Talking. Some of us love to talk. Others of us talk very little. My mother was a great talker. My dad can go for hours without saying a peep. And if we aren’t talking there are certainly those around us who are. Then again, often our mouths might not be moving but we are talking a mile a minute in our heads.
To live daily in the silence, we must limit the talking. To enjoy the physical and spiritual benefits of silence, we must rein in our desire to talk — both to others and to ourselves.
That doesn’t mean we have to give up being friendly. Heavens no! Silence produces joy and happiness. Which means we should be friendly, sharing that joy and happiness with others. Instead of talking, our entire demeanor should be radiating joy and happiness.
But isn’t talking being friendly, you may be asking. And, yes, it frequently is. I’m not saying to eliminate friendly or positive conversation. I’m saying we need to be mindful of our talking and eliminate the unnecessary chatter.
When I was on retreat and walking the grounds or was in the library, I’d encounter others. Sometimes I’d come across a work crew. The understanding was there was to be no talking. We waved and smiled. There was no verbal communication. Those physical signs communicated plenty. There was no need to add words.
The same in the workplace. How many conversations are just idle chatter or, worse, gossip? Talk that is not positive. Talk that is not life-giving.
The goal of living daily in the silence is to better your life: physically, mentally, emotionally, and spiritually. And the easiest way to begin is to cut down on talking. Talking out loud and talking in your head.
Talking creates a lot of noise. It is however very often necessary and we’ll address more about talking and situations in the next four posts. Today the goal is simply to cut down on the amount of chatter we are putting out of our mouths and allowing in our minds. So how do we do that?

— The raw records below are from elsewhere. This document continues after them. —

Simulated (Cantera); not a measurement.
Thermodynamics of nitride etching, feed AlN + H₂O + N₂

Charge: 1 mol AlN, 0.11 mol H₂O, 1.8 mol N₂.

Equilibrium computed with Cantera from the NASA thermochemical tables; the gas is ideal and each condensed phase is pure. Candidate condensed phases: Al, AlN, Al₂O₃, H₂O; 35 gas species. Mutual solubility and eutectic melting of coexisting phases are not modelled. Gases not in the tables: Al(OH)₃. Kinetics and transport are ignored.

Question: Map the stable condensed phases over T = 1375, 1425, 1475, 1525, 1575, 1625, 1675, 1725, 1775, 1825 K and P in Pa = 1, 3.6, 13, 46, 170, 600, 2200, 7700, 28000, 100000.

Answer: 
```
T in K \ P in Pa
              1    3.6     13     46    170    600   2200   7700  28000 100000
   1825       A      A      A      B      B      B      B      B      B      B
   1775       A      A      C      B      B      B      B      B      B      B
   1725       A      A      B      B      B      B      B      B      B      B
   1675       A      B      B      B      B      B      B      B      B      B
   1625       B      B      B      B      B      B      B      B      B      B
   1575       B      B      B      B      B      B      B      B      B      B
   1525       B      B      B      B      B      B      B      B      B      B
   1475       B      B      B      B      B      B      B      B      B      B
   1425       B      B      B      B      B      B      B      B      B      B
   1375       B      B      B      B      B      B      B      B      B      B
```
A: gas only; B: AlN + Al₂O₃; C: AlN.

The first step is to resolve to not talk unless you have to. Resolve is important. You are telling yourself what you want.
The second step is to listen more. If you are listening — really listening — then you can’t be talking. So when you say, “Hi! How are you?” Listen to what the person tells you. Tune in to the other person. Don’t let your brain run ahead with what you want to tell them.
The third step is to put the focus on the other person, and take the focus off yourself.
Dale Carnegie in How to Win Friends and Influence People tells us the secret in doing so is to let the other person talk to you. Get the other person to tell you about him or herself. Which means you have to truly listen. And listening means no talking.
Talking puts the focus on us. It’s an essentially selfish act. It strokes the ego. The real prize, though, is letting the other person talk and perhaps he or she will praise you.
Because no one listens anymore. If you stop talking and listen, people will notice — and they’ll think you’re the best person on the planet.
There are times when we must talk. But just as often opportunity will present itself so we can then let the other person do most of the talking.
Step four is to clear the talking in our heads. This is the more difficult step. Because our brain doesn’t like to sit around and do nothing. It will pick up a snippet of conversation and begin worrying it like a dog worrying a bone and suddenly you’ll find yourself getting all worked up or agitated or angry over something that is most likely nothing.
We will deal with the mind in more detail in steps seven and eight of the 8-Fold Path. For now, when your mind is running away with interior dialogue, stop focusing on the dialogue and instead focus on something around you: your work, the clouds, a picture you like, your breathing, anything that will for you break that mental chatter.
The path to silence in our everyday lives, and reaping the benefits silence gives, begins with quieting our own noise machine: our mouths and our minds. For some of us, that will be relatively easy. For perhaps most of us, it will be a difficult task. Difficult, but not impossible. In fact, very possible.